Du-u-um Dum Dum Du-u-um! Legal Day One is THE BIG DAY for mergers and acquisitions (M&A)! It is the day two organizations become one. It is also the day the sins of Day Zero activities—or lack-thereof—come home to roost.
As we saw in Part 2 of the C-Suite Series, there are many pitfalls executives walk right into that sink expected M&A cost synergies down the road. Legal Day One (LD1) is down the road. This is where lack of IT due diligence during Day Zero cost analysis and timelines hits the bottom line; and we learned in Part 1 that IT integration has a big impact on the bottom line, bringing in up to 50 percent of M&A value and cost savings.
In Part 3 of the C-Suite Series, we’ll explore some of the pitfalls of LD1 that can destroy M&A cost synergy goals as well as where to go to get more information to avoid these and other M&A pitfalls.
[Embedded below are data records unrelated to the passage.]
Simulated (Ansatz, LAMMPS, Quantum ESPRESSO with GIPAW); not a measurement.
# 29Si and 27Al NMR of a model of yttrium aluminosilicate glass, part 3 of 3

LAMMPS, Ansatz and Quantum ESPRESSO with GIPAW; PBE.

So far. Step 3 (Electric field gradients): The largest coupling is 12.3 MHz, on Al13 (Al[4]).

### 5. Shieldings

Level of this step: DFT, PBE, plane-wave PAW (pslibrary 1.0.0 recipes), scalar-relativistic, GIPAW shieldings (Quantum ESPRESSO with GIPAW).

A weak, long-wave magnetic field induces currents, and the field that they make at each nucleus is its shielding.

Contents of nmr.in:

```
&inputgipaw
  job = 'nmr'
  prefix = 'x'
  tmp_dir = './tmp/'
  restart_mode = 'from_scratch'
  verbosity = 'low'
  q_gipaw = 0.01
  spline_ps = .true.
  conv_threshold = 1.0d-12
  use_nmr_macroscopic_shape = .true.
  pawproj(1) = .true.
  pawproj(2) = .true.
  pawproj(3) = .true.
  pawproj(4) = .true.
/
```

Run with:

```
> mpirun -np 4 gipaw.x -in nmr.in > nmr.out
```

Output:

LD1 pitfall #1: Lack of integration planning
Legal Day 1 and the 3-6 months after are all about getting the two organizations to work together to migrate and consolidate directory and communication systems without disrupting the new collaboration efforts. That’s a tall ask given that LD1 is a set-in-stone date with strict transition service agreements (TSA) assigning fees for any delayed system cutovers proceeding LD1.
This is why IT involvement in Day Zero timelines is so important because the IT team will give executives a realistic timeline for these projects. Even with IT due diligence performed before the deal is signed, lack of integration planning for LD1 and the system migrations that follow will continue to sink your expected cost savings and revenues and undermine the perceived success of the deal to the marketplace.
For example, if you fail to fully define network connectivity requirements, critical business processes might be unable to access customer data, disrupting services and shaking consumer confidence in the new company. Without a complete application inventory and recommended endstate portfolio, you might inadvertently fail to support applications that are needed for important business functions, as well as miss out on true rationalization opportunities.
LD1 pitfall #2: Lack of communication
This quote sums up LD1 pitfall #2 perfectly:
"In any acquisition or divestiture, there are a lot of moving parts and parallel execution. If any one of them is late or doesn’t get done right, it can create heartache on everybody’s part down the line. You have to get the right people involved upfront, people who understand the nature of the transaction and what’s going to be needed."- Jarrod Roark, Professional Services Director, Quest Software
Just like executives need to include IT decision makers in Day Zero activities, so too do IT decision makers need to create effective channels of communication to and from business stakeholders to ensure actual LD1 services like email, free-busy, shared calendaring, and instant messaging are working. They must also ensure that essential business processes necessary to the security of the organization or the goals of the M&A are maintained and prioritized during the LD1 transition time.